An Old-School Crystal Radio That Broadcasts High-Tech News

A crystal radio set is almost like magic. Sound appears, seemingly out of nowhere, powered not by cords and batteries, but by the very air around you. “You can’t quite work out how it comes alive,” says Julian Oliver. “But it just does.” Oliver is an artist and “critical engineer,” who for his most recent project […]

A crystal radio set is almost like magic. Sound appears, seemingly out of nowhere, powered not by cords and batteries, but by the very air around you. “You can’t quite work out how it comes alive,” says Julian Oliver. “But it just does.”

Oliver is an artist and “critical engineer,” who for his most recent project created a modern-day crystal radio with a distinctly modern twist. Instead of broadcasting AM radio waves, the Crystal Line, now on display at The Cutting Room in Nottingham, England, uses a mini computer to crawl the web in search for the latest military and defense news. Stories about brain-controlled fighter jets, artificial intelligence and drones are translated from text to speech, sent to an AM transmitter and broadcast.

Like crystal sets from the past, Oliver’s version turns radio waves directly into sound. It uses something called a "crystal detector," in which a thin wire touches a semi-conducting crystal (Oliver's uses Zincite). This is what turns radio waves into sound waves.

The modern-day spin of Oliver's project may seem incongruous, but crystal radios have a long history with warfare. In World War I, the device was a lifeline for troops in the trenches. It broadcast tactical information like position and instructions from command, but it was a cultural lifeline, too. “You had huge numbers of people crouching over these little radio sets hearing what may actually be the last piece of music they ever hear,” says Oliver.

The radio forever changed warfare, and not just in the way information was communicated. Oliver likes to remind people that the crystal radio marked the beginning for so many other technologies. “The moment that an inanimate object can talk back, what do you have?” he asks. “You have networking.”

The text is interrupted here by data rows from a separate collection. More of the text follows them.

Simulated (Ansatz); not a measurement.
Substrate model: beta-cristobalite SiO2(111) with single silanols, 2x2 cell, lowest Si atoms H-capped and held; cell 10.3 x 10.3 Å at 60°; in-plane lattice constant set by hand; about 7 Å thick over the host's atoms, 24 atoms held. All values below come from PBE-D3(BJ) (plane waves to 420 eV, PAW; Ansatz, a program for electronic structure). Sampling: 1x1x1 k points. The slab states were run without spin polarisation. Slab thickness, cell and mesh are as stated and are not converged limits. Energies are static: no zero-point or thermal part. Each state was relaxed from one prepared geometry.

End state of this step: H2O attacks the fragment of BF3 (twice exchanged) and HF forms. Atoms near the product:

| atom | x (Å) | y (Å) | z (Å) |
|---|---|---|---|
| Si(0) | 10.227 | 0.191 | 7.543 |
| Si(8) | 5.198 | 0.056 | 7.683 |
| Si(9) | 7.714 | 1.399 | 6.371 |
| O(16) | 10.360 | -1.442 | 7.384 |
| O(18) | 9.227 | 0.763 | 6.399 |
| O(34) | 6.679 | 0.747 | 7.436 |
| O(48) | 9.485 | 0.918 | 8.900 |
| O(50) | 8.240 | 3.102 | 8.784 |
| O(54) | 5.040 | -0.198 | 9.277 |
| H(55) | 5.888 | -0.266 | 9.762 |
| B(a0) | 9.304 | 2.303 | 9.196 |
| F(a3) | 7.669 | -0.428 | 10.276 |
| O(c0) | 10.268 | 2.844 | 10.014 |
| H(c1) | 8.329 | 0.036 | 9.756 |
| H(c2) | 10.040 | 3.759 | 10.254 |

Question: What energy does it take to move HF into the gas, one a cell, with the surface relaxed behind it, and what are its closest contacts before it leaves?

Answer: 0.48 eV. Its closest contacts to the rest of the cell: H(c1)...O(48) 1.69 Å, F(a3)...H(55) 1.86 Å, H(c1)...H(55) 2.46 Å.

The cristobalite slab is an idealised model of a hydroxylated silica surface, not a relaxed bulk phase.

It’s a nice conceptual loop when you consider how much of the news you hear through the Crystal Line is indebted to the very radio that’s broadcasting it. Drones, encryption technology, GPS and even the nuclear arms race are, in some way, decedents of those primitive radio technologies. “I wanted to cast a lineage from the birth of radio to what became its monstrous grandchildren,” he says. “The future combat systems.”